It is amazing how much energy older auto companies have spent misleading people about alternative fuel vehicles.
Looks like it is time for me to update my list, however I need to track down the official Toyota press release as it seems every time I post an update on Toyota’s decade long solid state press release run people say it isn’t official and it will be MASS PRODUCED soon.
Toyota official press releases on solid state
2010 investigating solid state
2013 mentions working on solid state
2017 ETA commercialize by Early 2020s
2019 Will establish a joint venture with Panasonic by 2020 no ETA on batteries
Toyota has missed the EV boat. They keep making excuses but the truth is that they’ve had their head in the same for over a decade since Tesla launched the model S. Toyota lobbied against EV subsidies simply because they were so far behind.

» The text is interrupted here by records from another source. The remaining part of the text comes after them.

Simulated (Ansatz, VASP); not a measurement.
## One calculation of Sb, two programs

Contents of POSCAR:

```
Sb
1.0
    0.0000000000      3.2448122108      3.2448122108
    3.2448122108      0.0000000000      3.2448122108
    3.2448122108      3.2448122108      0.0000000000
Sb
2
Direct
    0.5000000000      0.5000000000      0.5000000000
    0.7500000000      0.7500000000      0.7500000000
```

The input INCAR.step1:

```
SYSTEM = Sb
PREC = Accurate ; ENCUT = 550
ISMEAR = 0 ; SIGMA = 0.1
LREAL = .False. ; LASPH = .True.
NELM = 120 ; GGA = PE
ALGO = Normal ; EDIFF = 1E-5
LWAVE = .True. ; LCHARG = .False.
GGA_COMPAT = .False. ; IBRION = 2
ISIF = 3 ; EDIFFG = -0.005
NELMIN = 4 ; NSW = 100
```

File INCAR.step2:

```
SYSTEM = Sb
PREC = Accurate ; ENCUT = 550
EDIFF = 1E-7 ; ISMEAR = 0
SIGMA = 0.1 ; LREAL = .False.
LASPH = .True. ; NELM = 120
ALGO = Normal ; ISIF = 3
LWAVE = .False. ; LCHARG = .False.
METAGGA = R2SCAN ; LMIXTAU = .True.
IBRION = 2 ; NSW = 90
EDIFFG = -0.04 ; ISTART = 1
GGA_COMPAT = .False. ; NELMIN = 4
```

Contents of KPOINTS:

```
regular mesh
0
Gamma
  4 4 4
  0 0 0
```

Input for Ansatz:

They are slated to become the next Blockbuster or Sears. It may take a decade or so, but I don’t believe they can innovate. They couldn’t even implement a simple order process to help overcome supply chain backlogs, they were the least prepared and one of the most affected.
I used to be a toyota lexus fan boy. Now i HATE the company because i have learned what they are up to. Greed at all cost, like Japanese whalers.
Japan’s lack of EV development is just sad. I want an EV Civic or Corolla hatchback so bad.
Meanwhile, Korean auto makers will go all in on electrification, as they’ve already divested further ICE R&D and dumped it all into battery / electric motor R&D. Japan auto will continue to die a slow death and have ever more obtuse design language.
Meanwhile, Korean auto makers will go all in on electrification, as they’ve already divested further ICE R&D and dumped it all into battery / electric motor R&D.
Hyundai Denies It’s Abandoning Combustion Engine Development — Jan 04, 2022
Toyota should just shut down or at least shut up.
Sensible people would just admit that they got EVs wrong and promise to work twice as hard to get themselves out of that hole and catch up to the leading edge companies.
Stupid people, make a mistake, refuse to admit it, then double-down (or go all in!, pick your favorite cliché).
Back in the middle of the last decade Samsung and MIT announced a solid state battery (SSB) that could last for 500 years, or more. That was the research part of work and Samsung took it back to its factories to ‘bring it to market’. We are still waiting.
We do have solid state batteries but they are hand built by very expensive technicians. Musk has complained that robots lack the dexterity to do the job.
Interestingly realistic numbers, but that definitely puts plans in perspective.
It’s pretty clear that solid state is Toyota’s end goal, but they have been overly optimistic about it’s actual manufacturability.
This really doesn’t matter as long as they continue to develop other battery products and don’t focus of this 1 technology.
Why do people still listen to Toyota’s battery plans? They are not on the leading edge of technology. Go talk to CATL if you want to know what the next Big Thing in battery tech is going to be.
Toyota keeping the faithful hoping while pushing ICE.
It’s like watching blockbuster with extra stupid
Gotta save money for that anti-climate and crazy right-wing donations…Toyota, you suck.
It’s unfortunate that Toyota wasted so much time on hydrogen. I hope they can turn it around, but this is not a promising sign. 10k in 2030 is peanuts
Toyota: “When everyone is dead due to soil erosion and drought, we should have something viable on the drawing board.”
Ironic considering rare earth mining for batteries lead tensioned issues too
God it would be great if Toyota went bankrupt and they are auctioned off for parts, someone needs to get ahold of this supposed SSB advancement that actually wants BEV to succeed and not just to push out more compliance cars and waste batteries on hybrids.
waste batteries on hybrids
You do realize that mathematically, using a finite amount of battery resource on hybrids over BEVs generates a much larger GHG reduction at scale, and results in a higher volume of cars that many more people can actually afford right? Turns out partially addressing the problem for a large chunk of the market has a larger raw GHG impact than a more aggressive fix for a fraction of that number of vehicles, as BEVs need at least 5x the amount of battery capacity each on average but don’t produce that scale of additional environmental benefit of even a basic hybrid for the vast majority of drivers.
The big BEV push over PHEV and even traditional hybrids, in the US at least, is largely political and not science based, even in the stupid agency I work for.